Following a pair of heartbreaking losses to Canada in the 2014 Sochi Winter Olympics, the men's and women's U.S. hockey teams will look forward to 2018 as their next chances to claim gold.
While the men's hockey team still has bronze to play for against Finland on Saturday, their chances of reaching the top of the podium are gone. The women are fresh off a devastating overtime loss to Canada in the gold medal game where they held a 2-0 lead in the third period.
There are plenty of questions for each team as they look forward to future competition, up through the 2018 Games in Pyeongchang, South Korea. While a ton is guaranteed to change between now and then, there are some immediate takeaways to make when looking toward the future.
Let's break down what that will look like for each team.
In 2010, the best American players were young and their potential was untapped. This year, many of them were in their primes and should still very much be around four years from now.

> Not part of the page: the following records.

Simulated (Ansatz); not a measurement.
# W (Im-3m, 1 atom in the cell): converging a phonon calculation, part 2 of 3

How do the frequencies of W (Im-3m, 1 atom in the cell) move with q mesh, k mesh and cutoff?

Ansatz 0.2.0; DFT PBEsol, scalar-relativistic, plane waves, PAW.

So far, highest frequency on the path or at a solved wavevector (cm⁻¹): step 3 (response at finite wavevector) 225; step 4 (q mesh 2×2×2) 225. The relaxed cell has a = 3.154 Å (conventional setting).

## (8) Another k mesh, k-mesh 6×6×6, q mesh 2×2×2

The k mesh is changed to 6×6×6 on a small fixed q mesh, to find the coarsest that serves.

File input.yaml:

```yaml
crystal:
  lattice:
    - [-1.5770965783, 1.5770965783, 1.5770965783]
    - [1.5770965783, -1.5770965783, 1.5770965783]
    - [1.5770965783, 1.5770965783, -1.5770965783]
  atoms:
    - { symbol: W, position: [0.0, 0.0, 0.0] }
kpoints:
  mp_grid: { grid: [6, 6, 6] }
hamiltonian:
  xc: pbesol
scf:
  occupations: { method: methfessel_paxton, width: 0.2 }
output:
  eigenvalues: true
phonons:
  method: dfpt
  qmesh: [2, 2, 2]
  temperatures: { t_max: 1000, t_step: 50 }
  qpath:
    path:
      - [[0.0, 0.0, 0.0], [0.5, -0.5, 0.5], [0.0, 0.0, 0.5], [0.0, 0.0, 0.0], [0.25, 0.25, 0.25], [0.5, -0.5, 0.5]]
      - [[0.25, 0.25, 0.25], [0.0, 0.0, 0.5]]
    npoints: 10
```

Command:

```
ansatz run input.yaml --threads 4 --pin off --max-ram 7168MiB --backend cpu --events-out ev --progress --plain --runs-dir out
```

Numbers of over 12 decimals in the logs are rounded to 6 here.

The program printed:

If the depth is right come 2018, the U.S. should have no problem putting together one of the best rosters—if not the best—in the world once again due to their many star players.
Of course, the men still have work to do in Sochi. They'll play Finland for bronze on Saturday, and per USA Hockey, head coach Dan Bylsma is ready:
Patrick Kane, at 25, has been one of the most dangerous players in the tournament. James van Riemsdyk has made huge strides and is proving to be a decent contributor at 24, so he will be at that peak prime age along with Kane come Pyeongchang.
Ryan McDonagh could be the team's best blueliner come 2018. The 24-year-old Rangers defenseman had himself a great Games this year and played his best during America's semifinal loss to Canada, when nothing was going right for the U.S.
Also look for Predators rookie D-man Seth Jones to break the roster by then. The 2013 fourth overall pick is currently 19, so expect for him to be firmly established as a prominent defenseman by then.
Some of the most notable players, however, will be past their primes in 2018. Captain Zach Parise will be 34 years old. T.J. Oshie will be 31 and David Backes will be 33.
Just as well, goalie Jonathan Quick will be 32. Ryan Miller was just 33 heading into this tournament, and he was picked over for the starting spot for Quick—far from surprising, but still worth noting as Quick will be of a similar age come 2018.
But ages like that aren't overly alarming. If anything, that much experience and two straight Olympic Games ending with bitter losses to Canada will give this team just what it needs to get past their ultra-talented and pesky rival.
Thanks to featuring a number of star players, the key to this team has slowly shifted from youthful talent to experience. Players like Parise, Backes, Kane and Oshie will be leading this team as far as these past experiences will take them.
The women's team has a bit more continuity in the international spotlight for their 'A' team, so to speak, as they compete in the World Championships every year—usually against Canada in the final.
They will defend their gold medal from the 2013 World Championships in 2015, since they do not hold top-level championships during Olympic years.
When that event in Malmo, Sweden, comes, they will have to hold off a Canadian squad that will surely still be seeking revenge after their painful 3-2 loss in 2013 in front of their home fans.
Even with a gold medal around their necks from Sochi, Canada will be a tough beast to conquer in Sweden for the Americans.
Age-wise, the best American players are relatively in good shape for 2018. Star forward Meghan Duggan is 26, and so is defender Kacey Bellamy.
Some young players might emerge as stars by the time 2018 rolls around. Amanda Kessel and Brianna Decker are both just 22 years old and are already noticeable contributors to the American squad.
Goaltending could emerge as an issue. Jesse Vetter was spectacular in Sochi, shutting out Canada for nearly 57 minutes before giving up two goals in the final three-plus minutes. But she's 28 and will be a 32-year-old come Pyeongchang. She can certainly start, but it's not by any means guaranteed.
Of course, the main focus for the Americans—as it will be for the men, too—will be their neighbor up north. It's pretty much a given that they will face off in the final in women's, so if they can't figure out a way to get past them when Olympic gold is on the line, Canada will continue to add to its four straight gold medals.